Advice on a loop function to subset data according to variables

Question

I have a dataset that has 453 variables (columns) and 119 observations (rows). It is comprised of 118 health observations for different countries over a number of years. For example, 10 of the 453 variables contain health data from Australia over a 10 year period; 8 of the 453 variables contain health data from Bangladesh over a 8 year period.

I want to subset these 453 variables into their own country-based data frames. The country name and year is in row 1 (e.g. Australia_2013, Australia_2014 etc). Seeing as though there are > 40 countries in this dataset, I would like to create a loop for this.

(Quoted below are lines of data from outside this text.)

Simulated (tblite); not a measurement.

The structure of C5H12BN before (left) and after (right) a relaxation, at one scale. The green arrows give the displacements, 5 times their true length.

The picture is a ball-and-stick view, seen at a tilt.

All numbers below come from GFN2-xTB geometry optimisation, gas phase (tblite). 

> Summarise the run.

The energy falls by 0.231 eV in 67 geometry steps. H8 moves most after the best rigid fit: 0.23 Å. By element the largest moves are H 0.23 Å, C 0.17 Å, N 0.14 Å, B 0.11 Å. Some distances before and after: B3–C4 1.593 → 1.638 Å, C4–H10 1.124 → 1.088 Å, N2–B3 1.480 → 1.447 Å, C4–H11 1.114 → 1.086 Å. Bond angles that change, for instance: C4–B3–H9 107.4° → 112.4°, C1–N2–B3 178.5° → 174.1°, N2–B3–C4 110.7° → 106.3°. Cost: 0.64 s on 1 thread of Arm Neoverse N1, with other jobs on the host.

From what I've read so far, I think I should create a vector list of country names and then write a loop function that subsets data according to the vector list. All of the examples I can find are for subsetting based on rows however.

Can anyone point me in the right direction, or share example code for this?

Much thanks in anticipation

Please provide a small sample of your data. Making a solution to the question will be easier if we have a dataset to work with (and we can also see the data structure that you're working with). It doesn't have to be the actual data. Only include the columns that you think will be useful. [See here if you need help making a reproducible dataset as an example.](https://stackoverflow.com/a/5965451/6288065) — LC-datascientist, Dec 08 '20 at 13:50
If you find any of the answers below useful, please mark it as "solved". Thanks! — Pittoro, Dec 08 '20 at 15:17
@LC-datascientist - Apologies too for not giving an example dataset. The example from your answer below is a comparable version to what i have. — Rebecca, Dec 09 '20 at 03:25

score 0 · Answer 1 · answered Dec 08 '20 at 14:13

here is a dplyr answer, for version >= 1.0.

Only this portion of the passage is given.